Page:
Same as Dostoevskiymember
54 posts
Location: vodka-country... and it's VERY COLD here


Posted:
so here is my story. it all began about a couple of months ago. i was invited to a wedding as a spinner, and ... well there we met. and when she took my chains that night, she was as gorgeous as noone else on this damn planet. then it went on and on and on BUT. the point is that she is , how do you say that, married? no she is not married, but she lives for a couple years now with her dude, and he is like 31, and he is some sort of house dj and stuff like that, and she sometimes calls me on the phone in the morning crying and telling me that she can't do it with him, that she loves me, and there was something between us and the dude knows, and i feel really like poo about it all.
but she is so damn cool, she is one day older than me (as i suppose we're almost astronomical twins), she spins as a goddess,.. and i think i love her.
don't know why i'm writing this here, just it happened to be that this is the only place i feel like i can write poo like this.
anyway i'm unhappy about all the her-staying-with-him, and in this case love sucks.
sucks.
sucks. frown

when it gets colder that -25, you don't really care


pounceSILVER Member
All the neurotic makings of America's lesser known sweetheart
9,831 posts
Location: body in Las Vegas, heart all around the world, USA


Posted:
Quote:

I learned what it was to love someone more than myself, and that was a gift which I can never repay.




perfectly said

I was always scared with my mother's obsession with the good scissors. It made me wonder if there were evil scissors lurking in the house somewhere.

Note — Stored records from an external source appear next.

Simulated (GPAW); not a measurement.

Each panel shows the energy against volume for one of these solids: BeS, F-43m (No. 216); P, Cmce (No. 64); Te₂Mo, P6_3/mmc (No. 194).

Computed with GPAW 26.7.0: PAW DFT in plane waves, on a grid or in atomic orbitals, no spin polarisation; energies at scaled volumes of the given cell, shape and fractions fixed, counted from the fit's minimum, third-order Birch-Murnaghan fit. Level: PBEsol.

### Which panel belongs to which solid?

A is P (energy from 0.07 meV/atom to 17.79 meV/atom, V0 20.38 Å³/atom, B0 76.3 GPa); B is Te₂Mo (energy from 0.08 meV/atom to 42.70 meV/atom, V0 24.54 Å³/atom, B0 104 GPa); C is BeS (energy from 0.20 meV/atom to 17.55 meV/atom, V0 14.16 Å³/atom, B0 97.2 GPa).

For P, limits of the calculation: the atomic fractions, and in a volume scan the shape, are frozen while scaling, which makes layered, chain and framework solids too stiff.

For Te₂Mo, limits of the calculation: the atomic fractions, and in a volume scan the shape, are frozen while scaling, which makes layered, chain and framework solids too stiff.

Do not meddle in the affairs of dragons for you are crunchy and good with ketchup.

**giggles**


_So_BRONZE Member
Skinny poi maker
313 posts
Location: Moscow, Russia


Posted:
Actually, I know all this story from the beginning to the end. It was march and Crazypedestrians ruined it....
She broke up with her "husband", actually, hes not - he's a boyfriend. And she called crazy, and said that there she is... finally. But what he said was-"Call me in a week or two..." So she was absolutely destroyed. And now she's back together with her boyfriend.
What I can say, is that if he really wanted her, he should have taken her, without this stupid "two weeks"....
What doesnt kill u, makes you stronger - now she is.

Sakura_MoonHop's Kitten Jester.
1,803 posts
Location: Wonderland igloo, Vic, Australia


Posted:
Love is a beautiful thing, the most perfect, amazing feeling on the entire planet....

Until it rips your fuc$ing heart out, shreds it into tiny pieces, so small they would fit through the eye of a needle, then scatters them all over the world. So you can never find all the miniscule pieces again. Leaving you with the cold empty feeling that freezes your veins and any life left in them. With a snap of its fingers your veins shatter, and the life drains out of you. Discarding you to find your only friends, a bottle of vodka and 200 tissues.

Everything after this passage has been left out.